Boston is a city in the northeastern part of the United States, the population of which is composed solely of those who live in the past and those who exist in the present. The one class reads the Transcript, goes to the Copley and thinks the "Mayflower" is still the ship of state. The other reads the tabloids, goes to the moving pictures and never thinks. So there is no particularly cogent reason why any real spirit of freedom, either of thought or action, should become an integral part of the Boston cosmos.

That no such spirit does thrive here was certainly obvious yesterday when the Watch and Ward Society under the gallant leadership of the Reverend Frank Chase amused some and irritated others who were spending the noon hour in or near the Park Street Church. For no one can name any city the Athens of America where as delightful a demagogue as Mr. Mencken is forbidden freedom.

Yet this little prophylactic frolic was but the outer representation of any inner ill. For a long time this Watch and Ward Society, among whose inactive members are some of the more esteemed citizens of the city, has played guardian to the people, established their moral code. And that code, being the expression of the active and more bigoted members, has been both a rule of ignorance and a law of pettiness. When any urban group submits to the ethical dicta of a prejudiced and demi-intelligent minority, that group has lost whatever claim to progressive decency it ever possessed.

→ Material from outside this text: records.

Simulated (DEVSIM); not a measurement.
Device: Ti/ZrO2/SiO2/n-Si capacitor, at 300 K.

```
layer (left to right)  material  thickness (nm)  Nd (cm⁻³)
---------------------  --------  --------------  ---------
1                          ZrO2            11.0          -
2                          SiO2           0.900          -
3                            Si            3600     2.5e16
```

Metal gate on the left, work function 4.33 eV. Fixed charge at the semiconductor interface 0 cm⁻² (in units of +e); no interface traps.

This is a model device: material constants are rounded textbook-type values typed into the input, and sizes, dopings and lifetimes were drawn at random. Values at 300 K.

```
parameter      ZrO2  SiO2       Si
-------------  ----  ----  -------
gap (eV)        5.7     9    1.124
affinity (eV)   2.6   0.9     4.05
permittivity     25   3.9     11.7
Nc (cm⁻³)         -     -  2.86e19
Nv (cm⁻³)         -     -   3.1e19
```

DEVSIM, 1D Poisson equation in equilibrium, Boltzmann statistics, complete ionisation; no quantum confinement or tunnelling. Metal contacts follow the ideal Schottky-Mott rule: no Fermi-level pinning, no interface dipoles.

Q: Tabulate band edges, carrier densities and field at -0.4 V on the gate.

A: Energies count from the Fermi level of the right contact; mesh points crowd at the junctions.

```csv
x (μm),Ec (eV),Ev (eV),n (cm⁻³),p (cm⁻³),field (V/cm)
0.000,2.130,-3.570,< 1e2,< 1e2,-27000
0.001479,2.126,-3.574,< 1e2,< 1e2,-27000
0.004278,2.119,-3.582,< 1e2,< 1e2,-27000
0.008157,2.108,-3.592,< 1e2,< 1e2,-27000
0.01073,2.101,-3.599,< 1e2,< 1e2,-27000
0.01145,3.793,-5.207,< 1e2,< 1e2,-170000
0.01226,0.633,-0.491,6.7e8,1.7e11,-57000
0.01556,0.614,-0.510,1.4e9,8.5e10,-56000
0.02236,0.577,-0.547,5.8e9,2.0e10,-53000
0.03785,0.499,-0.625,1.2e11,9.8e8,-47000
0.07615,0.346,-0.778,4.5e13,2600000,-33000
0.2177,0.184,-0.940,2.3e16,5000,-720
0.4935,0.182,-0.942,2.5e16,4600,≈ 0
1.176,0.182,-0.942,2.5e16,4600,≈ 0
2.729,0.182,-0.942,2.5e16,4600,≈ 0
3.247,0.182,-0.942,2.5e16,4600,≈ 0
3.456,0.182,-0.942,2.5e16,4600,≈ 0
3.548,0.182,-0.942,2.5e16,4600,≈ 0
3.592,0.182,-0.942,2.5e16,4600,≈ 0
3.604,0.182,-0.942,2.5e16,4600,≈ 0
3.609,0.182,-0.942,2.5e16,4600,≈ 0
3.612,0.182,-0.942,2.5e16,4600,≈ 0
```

The Watch and Ward Society has for years, with no legal status whatever forced the booksellers and news dealers of the community to refrain from selling any book or paper on their list of the immoral, unmoral, and anti-Wardian Thus they have been able to act as dictators with no opposition. For they have remained sufficiently indefinite as a legal entity to prevent attack upon them. Mr. Mencken's point, according to his own words, is to bring them out in the open before a court. Thus their right to dictatorship can be once and for all tested. That he is right in this, few can doubt.

Of course there are many who scruple at the publicity complex so manifest in Mr. Mencken's case. Yet, for once, the gentleman for Baltimore is on the side of sanity and discretion. If Boston is to harbor Tartuffes, it is well to be aware of the fact here, that one may protect oneself against them. And since the Watch and Ward Society is firmly established it is evident that Mr. Mencken is waging justified, protective warfare. Ethics are not the most facilely adjusted elements in any urban administration. Yet an occasional acquaintance with them hurts no one. Ward bosses of the Watch variety who believe that the end justifies the means are rather anachronistic anyway. And certainly they do not present the most pleasant spectacle either in Boston book shops or on Boston Common.